Get the size/length of an array column

You can use the size function and that would give you the number of elements in the array. There is only issue as pointed by @aloplop85 that for an empty array, it gives you value of 1 and that is correct because empty string is also considered as a value in an array but if you want to get around this for your use case where you want the size to be zero if the array has one value and that is also empty string.

//source data
val df = Seq((Array("a","b","c"), 2), (Array("a"), 4),(Array(""),6)).toDF("friends", "id")
//check the size of the array and see if it 1 and first element is empty string then set value to 0
val df1 = df.withColumn("no_of_friends",when(size(col("friends")) === 1 && col("friends")(0) === "" , lit(0)).otherwise(size(col("friends")) ))
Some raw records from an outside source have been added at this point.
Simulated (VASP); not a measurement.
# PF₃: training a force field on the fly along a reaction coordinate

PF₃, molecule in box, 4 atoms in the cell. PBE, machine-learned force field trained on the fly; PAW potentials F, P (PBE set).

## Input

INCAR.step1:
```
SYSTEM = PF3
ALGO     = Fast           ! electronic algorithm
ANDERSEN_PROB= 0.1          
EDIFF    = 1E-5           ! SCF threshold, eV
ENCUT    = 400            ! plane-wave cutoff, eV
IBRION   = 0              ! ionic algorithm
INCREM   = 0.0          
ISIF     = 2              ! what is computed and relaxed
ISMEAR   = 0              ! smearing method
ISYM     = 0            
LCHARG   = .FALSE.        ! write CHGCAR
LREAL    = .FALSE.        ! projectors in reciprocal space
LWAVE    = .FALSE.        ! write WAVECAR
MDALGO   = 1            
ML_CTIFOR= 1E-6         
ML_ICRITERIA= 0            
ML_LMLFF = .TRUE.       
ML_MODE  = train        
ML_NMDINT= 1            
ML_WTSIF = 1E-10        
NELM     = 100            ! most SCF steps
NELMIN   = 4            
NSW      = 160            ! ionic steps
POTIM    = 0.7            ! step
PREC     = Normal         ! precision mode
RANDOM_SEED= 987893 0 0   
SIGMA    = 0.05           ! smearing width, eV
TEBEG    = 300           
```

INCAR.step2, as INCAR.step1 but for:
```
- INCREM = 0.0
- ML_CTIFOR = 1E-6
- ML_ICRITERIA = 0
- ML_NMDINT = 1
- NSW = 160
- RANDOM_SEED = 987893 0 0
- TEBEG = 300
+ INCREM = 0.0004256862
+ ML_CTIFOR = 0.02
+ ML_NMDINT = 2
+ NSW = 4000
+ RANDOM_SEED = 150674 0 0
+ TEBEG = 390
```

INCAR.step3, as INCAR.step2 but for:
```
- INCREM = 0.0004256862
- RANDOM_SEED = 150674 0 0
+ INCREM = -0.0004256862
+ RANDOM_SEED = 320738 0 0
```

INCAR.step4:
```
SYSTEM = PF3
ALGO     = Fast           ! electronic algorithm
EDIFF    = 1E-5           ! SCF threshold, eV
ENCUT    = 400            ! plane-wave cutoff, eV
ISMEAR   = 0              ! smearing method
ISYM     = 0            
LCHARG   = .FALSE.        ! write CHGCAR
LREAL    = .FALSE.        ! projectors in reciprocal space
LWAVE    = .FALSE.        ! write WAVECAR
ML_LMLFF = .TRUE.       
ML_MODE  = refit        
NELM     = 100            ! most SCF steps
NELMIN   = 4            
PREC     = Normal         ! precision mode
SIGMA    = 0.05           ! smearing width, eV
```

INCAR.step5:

You can verify the output as below:

enter image description here


You can use the size function:

val df = Seq((Array("a","b","c"), 2), (Array("a"), 4)).toDF("friends", "id")
// df: org.apache.spark.sql.DataFrame = [friends: array<string>, id: int]

df.select(size($"friends").as("no_of_friends")).show
+-------------+
|no_of_friends|
+-------------+   
|            3|
|            1|
+-------------+

To add as a new column:

df.withColumn("no_of_friends", size($"friends")).show
+---------+---+-------------+
|  friends| id|no_of_friends|
+---------+---+-------------+
|[a, b, c]|  2|            3|
|      [a]|  4|            1|
+---------+---+-------------+